Bukka White

Booker T. Washington "Bukka" White (November 12, 1906 – February 26, 1977) was an American Delta blues guitarist and singer. "Bukka" is a phonetic spelling of White's first name, though he preferred "Booker." White was a first cousin of B.B. King's mother (White's mother and King's grandmother were sisters). There has been disputes on what year White was born, some saying between 1902-1905 and others 1907-1909.

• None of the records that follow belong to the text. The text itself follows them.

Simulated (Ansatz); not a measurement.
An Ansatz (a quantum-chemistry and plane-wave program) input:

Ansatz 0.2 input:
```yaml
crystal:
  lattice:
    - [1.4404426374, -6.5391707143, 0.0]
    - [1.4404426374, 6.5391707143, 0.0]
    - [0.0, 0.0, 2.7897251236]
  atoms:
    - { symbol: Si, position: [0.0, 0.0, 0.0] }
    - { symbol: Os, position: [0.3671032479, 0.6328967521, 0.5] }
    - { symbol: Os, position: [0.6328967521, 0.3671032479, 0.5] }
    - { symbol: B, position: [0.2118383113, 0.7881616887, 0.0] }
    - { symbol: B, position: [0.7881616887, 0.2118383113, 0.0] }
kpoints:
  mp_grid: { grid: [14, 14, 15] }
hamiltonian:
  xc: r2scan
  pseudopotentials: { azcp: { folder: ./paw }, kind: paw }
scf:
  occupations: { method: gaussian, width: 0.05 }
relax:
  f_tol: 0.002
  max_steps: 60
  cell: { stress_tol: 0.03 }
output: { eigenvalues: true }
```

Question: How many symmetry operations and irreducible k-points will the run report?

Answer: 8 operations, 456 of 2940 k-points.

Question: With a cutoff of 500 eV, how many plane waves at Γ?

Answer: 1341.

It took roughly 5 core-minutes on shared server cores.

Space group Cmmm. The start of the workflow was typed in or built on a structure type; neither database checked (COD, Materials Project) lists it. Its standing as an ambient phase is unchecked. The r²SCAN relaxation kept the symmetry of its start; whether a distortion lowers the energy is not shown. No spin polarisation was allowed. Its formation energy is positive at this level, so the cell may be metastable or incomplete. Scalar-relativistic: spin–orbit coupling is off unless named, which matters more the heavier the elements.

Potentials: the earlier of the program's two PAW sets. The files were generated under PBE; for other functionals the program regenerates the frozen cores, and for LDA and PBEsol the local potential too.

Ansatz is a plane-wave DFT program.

He first recorded for Victor Records in 1930. His recordings for Victor, like those of many other bluesmen, fluctuated between country blues and gospel numbers. Victor published his photograph in 1930. His gospel songs were done in the style of Blind Willie Johnson, with a female singer accentuating the last phrase of each line. Nine years later, while serving time for assault, he recorded for folklorist John Lomax. The few songs he recorded around this time became his most well-known: "Shake 'Em On Down," and "Po' Boy". (Read more at Wikipedia)

Links To Peel

Peel was a fan of the country blues, which was the earliest form of the genre, and would often play vintage reissues and more recent country blues tracks on his shows, including some by Bukka White. White was rediscovered in the 1960s by blues scholar and Peel favourite John Fahey, who wrote a letter addessed to "Booker T. Washington White (Old Blues Singer), c/o General Delivery, Aberdeen, Mississippi", hoping that it might reach the singer. White replied and soon afterwards recorded an LP for Fahey's Takoma label, He was able to resume his career, made further recordings and and played to young white audiences at blues and folk festivals, like the famous Newport Folk Festival. White visited Britain in 1967 as part of an American Folk Blues Festival package tour, together with fellow Delta blues veterans Son House and Skip James. It is not known whether Peel saw them perform at that time.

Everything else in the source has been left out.